Being Human series 4 episode 4 review: A Spectre Calls
Being Human delivers the first dud of the new series. Read Mark's review of A Spectre Calls here...
This review contains spoilers.
4.4 A Spectre Calls
Well, that wasn’t very good now, was it?
It’s a truth every Being Human fan knows only too well: throughout each and every series to date, there have been at least one or two genuine clunkers to offset the largely outstanding stuff. It was with something of a heavy heart, then, when the credits rolled on A Spectre Calls, that I realised Whithouse and Co. had failed to buck the trend this time round.

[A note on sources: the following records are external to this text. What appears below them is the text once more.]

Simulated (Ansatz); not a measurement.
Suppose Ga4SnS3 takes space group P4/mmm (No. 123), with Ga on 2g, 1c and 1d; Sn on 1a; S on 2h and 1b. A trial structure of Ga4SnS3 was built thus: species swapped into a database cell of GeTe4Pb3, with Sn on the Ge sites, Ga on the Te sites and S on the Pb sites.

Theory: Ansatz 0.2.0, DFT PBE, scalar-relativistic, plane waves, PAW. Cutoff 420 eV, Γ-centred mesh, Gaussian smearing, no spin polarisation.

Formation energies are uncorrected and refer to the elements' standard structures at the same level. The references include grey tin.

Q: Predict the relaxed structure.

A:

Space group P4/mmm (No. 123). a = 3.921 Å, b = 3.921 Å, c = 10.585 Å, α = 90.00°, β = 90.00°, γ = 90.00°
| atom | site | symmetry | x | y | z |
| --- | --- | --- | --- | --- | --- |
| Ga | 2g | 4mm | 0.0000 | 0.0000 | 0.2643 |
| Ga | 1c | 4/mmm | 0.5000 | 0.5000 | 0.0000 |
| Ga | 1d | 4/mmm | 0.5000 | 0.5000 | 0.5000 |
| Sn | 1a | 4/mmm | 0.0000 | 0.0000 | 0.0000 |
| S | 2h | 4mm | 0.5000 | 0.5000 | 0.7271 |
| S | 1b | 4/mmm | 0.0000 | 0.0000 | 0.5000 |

The first three episodes had delivered two pearls and one average-but-necessary series opener so perhaps I should have seen it coming.
Really, though, this has to be the worst episode since the horrors of series three’s Type 4. Where that outing was plain pointless, this was both pointless, and extremely boring to boot. Beyond delivering Annie’s big power reveal, can anyone honestly give a satisfactory reason for much of what happened here? I mean, if you’re going to send someone from beyond the grave to do the dirty deed on the war child, you could at least send someone credible, no?
Credibility is a sometimes questionable concept when it comes to fantasy, I understand that. But within the universe and rules that the show has built up to date, I simply refuse to believe that any of our beloved characters, particularly Annie, would have been taken in by Kirby’s creepy-but-nice shtick. Annie is naïve and a bit of a drip, we all know that, but she’s not a complete mug. While she’s had a tough time of it of late (is that a bit of an understatement?) it was simply a stretch too far for me to believe that she would have been taken in by Kirby. Without that credibility, of course, the entire premise of the episode falls down.
Kirby was, quite simply, a creep. I like James Lance, having admired his work in I’m Alan Partridge, but his portrayal here was too much of a cartoon villain to be believable as a shoulder for Annie to cry on. The voice, the smarmy smile; the undercurrent of a complete and utter bastard was laid bare for all to see. Apart from Annie, Tom and Hal, it would seem.
His manipulation of all three also lacked credibility. Tom is a young lad without a father figure, I get that, but I you’re looking to provide him with such, surely that figure has to be just a little bit likeable, rather than planting obvious seeds of doubt that anyone would spot a mile away. Hal had his number, and Kirby’s threats to shake him off the scent did at least make some sort of sense here.
Hal needs his routine, once more hammered home throughout the episode (it would be nice if future episodes weren’t quite so blatant about this, to be honest) and Kirby’s threat to his safe little world was troubling. However, I’m just not sure that it would have gone as far as that in the first place, as I can’t believe that Kirby would have been allowed to stay in the house for as long as he did.
But Nina sent him, right? Well, even if Annie had believed that to be true, she would surely be able to use her instincts a little better and not be quite so swift to tell her friends to bugger off at his behest?
Bringing back the Box Tunnel Massacre seemed a misstep, too. If we’re going to embrace this new version of the Being Human universe, which I’m all too happy to do, can’t we just put that to bed?
As far Annie’s big reveal, that really was something, wasn’t it? We’ve all predicted that she was going to break out the big guns at some point in this series, and it was worth waiting for. It’s just such a shame that it took a whole episode of guff to bring it to the boil.
I have little doubt that when we all look back on this series, this is the episode that, Annie’s freak-out aside, few of us will care to remember. The humour was there, the scares were there. Heck, even Damien Molony’s sweaty pecs were there. But the credibility most definitely was not.